Tuesday, August 13, 2013

Making Sense of Genealogical Clutter


At the recent Jewish genealogy conference, I rather sheepishly found myself attending Rhoda Miller's session entitled Organize It. Sheepishly because I am often thought of as quite organized, but I knew that my organizational system had deteriorated over time and required some fresh energy. Piles of genealogical papers now line my office, falling outside of the files neatly labeled by family name. Paper has always been my Waterloo, especially those difficult to classify scraps that still feel too important to pitch. While originally quite organized electronically, even that has begun to breakdown.

Showing up at Rhoda's door meant I was acknowledging a problem and hoping for fresh ideas. She did not disappoint.

The system she proposed made use of color coding. Each family name was assigned a color, after a marriage when a name changed, the color also changed. Thus a woman pre-marriage would reside with her family's color, moving to her husband's color post marriage, not unlike the Polish Books of Residents that cross her off and move her to her husband's page.

Rhoda's paper system uses binders with a clear plastic pocket with the tree. Binders and files are about people, places and documents. She then transposes her paper system into electronic by making use of a free site, Foldermarker.com. This site allows you to color code files. Because she groups and color codes by family name, once organized the color coding was less relevant as whole groupings were of one color. Despite this she found that the act of organizing by color forced a new organizational focus that was helpful.

Perhaps my main take-away was to organize by name. I have folders by type, for example 1940 census records, 1930 census records etc. Rhoda would instead have the family name and under it the following categories: Documents, Pictures, Oral Histories, Places, Correspondence and Yad Vashem. Document files start with the year as they begin to tell a story once in chronological order.

Digital resources that she makes use of include theorganizedgenealogist.net, the previously mentioned Foldermarker.com and of course Evernote and Dropbox. I have been finding Dropbox very useful to share information with clients for whom I do genealogy research. At the conference resource room, I also found it helpful in accessing their material to do research as my research files were available on any computer.

She talked about efforts to organize a research segment, much of what I did prior to trips to the Family History Library. She began by asking what do you want to know, then what you already know. She then thought about what and where were the resources, including who can give expert advice. Finally the act of tapping those resources began with social history, a source of insight along the way.

When doing research offsite she offered some practical hints. Keep a packed supply bag and dress in layers with pockets. Use a conference badge holder, great place for glasses and copy cards. Bring a flash drive and here I shall interject one of my own tips, take a name and address label and mark it. Invariably you will forget one in a public computer. I try not to use an extremely large one as it is just more data to possibly lose and make sure you don't have personal or financial info on it. Charge your camera for photos and bring a magnifier with a light. Weigh the value of a laptop as it can be a headache to carry or store when you take a break. I used to bring a small one with a lock, a password, and little on it to worry about were it to disappear. Finally bring an iPad with your GEDCOM file. She recommended an app called GedView which I will need to compare to the one from Ancestry which I currently use.

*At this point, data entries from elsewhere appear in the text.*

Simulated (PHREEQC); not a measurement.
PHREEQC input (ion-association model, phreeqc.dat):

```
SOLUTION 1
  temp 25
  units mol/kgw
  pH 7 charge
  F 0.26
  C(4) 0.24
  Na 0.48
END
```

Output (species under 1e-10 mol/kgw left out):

Rhoda spent some time on evidence analysis and noting sources as original, derivative or authored (synthesis). She discussed the Genealogy Proof Standard which requires a reasonably exhaustive search, complete and accurate citation of sources, analysis and correlation of data and an attempt to resolve conflicts. She recommended writing it up because it makes you think. I chuckled at that as many of my insights have come when writing for this blog.

Finally she turned her attention to my nemesis; challenges to organization. Within that fell the categories of possibilities, correspondence, research sub tasks, scraps of paper,odd sized paper and miscellaneous items. Some of her recommendations were to make a scrapbook of your scraps. For me those include those notes jotted on an envelope from early conversations with my parents on family history, precious because my father was still alive and memories were still intact. For odd sized papers such as maps she uses artist portfolios and for other things such as parents' address books she used archival boxes.

Now to set aside some time and tackle that office!